- 700BC: The first known metal stampings produced.
- 1550: A new process developed involving as many as twelve men to turn a large screw press to form metal into coins.
- 1880’s: Metal stamping credited for producing mass quantities of bicycle parts at cheaper cost than forging.
- 1900’s: Henry Ford resisted the use of stamped parts, but when the Ford Company outpaced the production of forged parts, he turned to the metal stamping process to meet demand.
- Today: Metal stamping is the backbone of metal manufacturing. The process continues to evolve to move more metal in one press stoke.
The Metal Stamping Process: Equivalent to a Hammer & Anvil
Metal Stamping involves placing flat sheet metal, in either coil or blank form, into a punch press. The operator sets up a die designed for a specific part in the press. Once the press is set up to run, it forms the metal into the desired shape with each up and down stroke.

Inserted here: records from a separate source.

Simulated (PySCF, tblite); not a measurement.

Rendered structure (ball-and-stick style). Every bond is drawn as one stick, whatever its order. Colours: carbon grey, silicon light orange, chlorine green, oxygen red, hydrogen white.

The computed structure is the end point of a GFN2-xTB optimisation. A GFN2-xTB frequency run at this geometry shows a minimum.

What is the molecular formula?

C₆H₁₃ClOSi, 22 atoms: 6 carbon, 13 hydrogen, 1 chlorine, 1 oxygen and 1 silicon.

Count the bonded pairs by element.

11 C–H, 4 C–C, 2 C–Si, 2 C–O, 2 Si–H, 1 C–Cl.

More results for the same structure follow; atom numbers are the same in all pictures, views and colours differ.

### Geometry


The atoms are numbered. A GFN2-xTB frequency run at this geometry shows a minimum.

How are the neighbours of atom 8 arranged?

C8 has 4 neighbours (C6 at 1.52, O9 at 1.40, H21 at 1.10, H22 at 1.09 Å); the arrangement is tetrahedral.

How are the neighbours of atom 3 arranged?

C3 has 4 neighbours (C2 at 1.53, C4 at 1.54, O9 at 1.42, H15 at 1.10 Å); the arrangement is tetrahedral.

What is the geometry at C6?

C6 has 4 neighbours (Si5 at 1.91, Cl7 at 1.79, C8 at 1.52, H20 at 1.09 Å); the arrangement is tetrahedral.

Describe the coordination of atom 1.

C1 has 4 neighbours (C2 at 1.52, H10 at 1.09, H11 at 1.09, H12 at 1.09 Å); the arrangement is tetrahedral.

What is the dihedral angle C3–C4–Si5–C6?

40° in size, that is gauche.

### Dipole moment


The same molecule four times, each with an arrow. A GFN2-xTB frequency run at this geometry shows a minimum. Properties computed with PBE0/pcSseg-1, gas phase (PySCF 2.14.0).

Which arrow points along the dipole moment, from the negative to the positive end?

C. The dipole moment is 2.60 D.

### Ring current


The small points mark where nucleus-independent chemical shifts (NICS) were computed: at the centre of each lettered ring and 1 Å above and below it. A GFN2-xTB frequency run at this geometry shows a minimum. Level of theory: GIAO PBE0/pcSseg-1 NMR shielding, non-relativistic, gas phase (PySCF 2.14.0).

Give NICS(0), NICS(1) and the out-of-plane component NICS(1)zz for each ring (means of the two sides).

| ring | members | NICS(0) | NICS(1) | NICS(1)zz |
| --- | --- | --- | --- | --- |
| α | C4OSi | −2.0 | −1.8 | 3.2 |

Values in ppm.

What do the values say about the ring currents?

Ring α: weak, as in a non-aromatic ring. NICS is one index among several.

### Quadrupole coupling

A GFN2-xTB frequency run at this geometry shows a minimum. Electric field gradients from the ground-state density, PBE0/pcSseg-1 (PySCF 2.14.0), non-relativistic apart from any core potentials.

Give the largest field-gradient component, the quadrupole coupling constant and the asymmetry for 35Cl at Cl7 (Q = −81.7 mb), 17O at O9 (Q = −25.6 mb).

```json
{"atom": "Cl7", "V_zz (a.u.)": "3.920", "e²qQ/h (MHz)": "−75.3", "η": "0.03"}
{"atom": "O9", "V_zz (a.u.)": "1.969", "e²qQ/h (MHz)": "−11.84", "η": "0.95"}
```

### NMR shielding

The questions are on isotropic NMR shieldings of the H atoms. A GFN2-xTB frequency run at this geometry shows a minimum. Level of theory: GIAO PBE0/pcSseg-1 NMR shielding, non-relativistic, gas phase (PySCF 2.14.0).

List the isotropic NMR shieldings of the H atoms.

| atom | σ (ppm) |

The metal stamping process can be a single stage operation where every stroke of the press produces the desired form on the metal.
Or metal stamping can involve a progressive process. With the progressive process, steel advances through different stations of the die.
Depending on the complexity of the part, the number of stations is determined and could include punching, blanking, bending, coining, embossing, and flanging. At the end of the process, the completed part is produced all in one die.